Automated Compliance Checking: NIST 800-53 Controls on Network Devices

Automated Compliance Checking: NIST 800-53 Controls on Network Devices

Turn NIST Controls Into Device Checks

Our quarterly NIST compliance audit required checking 23 controls across 150 Cisco and FortiGate devices, and it was consuming an entire engineer-week before we even got to evidence cleanup. I was sitting in our maintenance office with three SSH sessions open, a spreadsheet full of control IDs, and a growing list of screenshots that nobody wanted to review twice.

We started by translating the audit language into checks that could actually be tested on network devices. AC-17 became remote access restrictions. IA-5 became password and authentication policy validation. AU-2 and AU-12 became logging configuration and forwarding checks. CM-6 became baseline configuration enforcement. On Cisco IOS XE 17.9.4 and FortiOS 7.4.3, those controls do not live in one clean place, so I had to map each control to commands, expected values, acceptable variants, and evidence fields.

The audit got real fast.

My working rule was simple: if my team could not explain a control result from the device output alone, the automation was not ready. That kept us honest when a control looked easy on paper but depended on radius server groups, admin profiles, syslog destinations, NTP authentication, SNMPv3 settings, or local fallback behavior. I prefer controls that fail loudly over controls that pass because the parser was too optimistic.

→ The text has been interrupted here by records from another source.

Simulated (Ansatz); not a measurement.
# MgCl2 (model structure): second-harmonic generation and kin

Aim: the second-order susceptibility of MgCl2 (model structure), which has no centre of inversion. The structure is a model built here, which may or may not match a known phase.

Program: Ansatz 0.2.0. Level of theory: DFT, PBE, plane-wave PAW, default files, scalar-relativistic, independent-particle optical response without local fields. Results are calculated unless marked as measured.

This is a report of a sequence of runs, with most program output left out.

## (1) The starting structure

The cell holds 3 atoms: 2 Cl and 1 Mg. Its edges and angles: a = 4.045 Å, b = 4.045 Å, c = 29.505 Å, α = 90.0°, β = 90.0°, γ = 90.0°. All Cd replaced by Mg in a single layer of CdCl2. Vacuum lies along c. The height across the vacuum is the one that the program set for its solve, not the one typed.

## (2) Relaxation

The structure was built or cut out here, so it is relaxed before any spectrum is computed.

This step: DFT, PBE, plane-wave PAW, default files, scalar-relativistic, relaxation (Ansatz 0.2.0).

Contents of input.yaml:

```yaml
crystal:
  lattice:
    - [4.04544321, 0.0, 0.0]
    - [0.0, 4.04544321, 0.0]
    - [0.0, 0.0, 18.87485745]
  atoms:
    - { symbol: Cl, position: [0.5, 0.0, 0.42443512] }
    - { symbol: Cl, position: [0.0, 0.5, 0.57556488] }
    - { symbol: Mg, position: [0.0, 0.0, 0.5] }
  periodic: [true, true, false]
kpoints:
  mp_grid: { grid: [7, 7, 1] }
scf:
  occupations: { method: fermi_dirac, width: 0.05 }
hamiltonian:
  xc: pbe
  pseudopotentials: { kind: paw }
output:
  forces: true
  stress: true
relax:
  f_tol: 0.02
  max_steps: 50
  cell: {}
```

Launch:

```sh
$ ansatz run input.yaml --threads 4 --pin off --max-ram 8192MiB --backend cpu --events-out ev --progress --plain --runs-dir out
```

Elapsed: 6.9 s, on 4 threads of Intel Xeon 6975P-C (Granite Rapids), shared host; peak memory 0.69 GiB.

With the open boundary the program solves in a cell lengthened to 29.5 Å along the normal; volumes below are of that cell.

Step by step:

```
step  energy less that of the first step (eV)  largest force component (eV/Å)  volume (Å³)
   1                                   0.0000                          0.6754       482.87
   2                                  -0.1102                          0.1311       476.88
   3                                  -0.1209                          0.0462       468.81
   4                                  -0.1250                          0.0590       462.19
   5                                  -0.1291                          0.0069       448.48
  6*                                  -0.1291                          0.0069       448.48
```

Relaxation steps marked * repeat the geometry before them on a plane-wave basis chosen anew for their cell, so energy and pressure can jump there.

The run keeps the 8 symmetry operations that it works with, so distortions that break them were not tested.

Normalize Cisco And FortiGate Output With Python

The first automation script did not handle multi-vendor command output differences. I assumed Cisco and FortiGate would format the same data in roughly comparable ways because the control intent was the same. That was wrong. Cisco output was mostly line-oriented with nested sections, while FortiGate output often came back as configuration blocks with different object names, implicit defaults, and VDOM context hiding the setting I actually needed.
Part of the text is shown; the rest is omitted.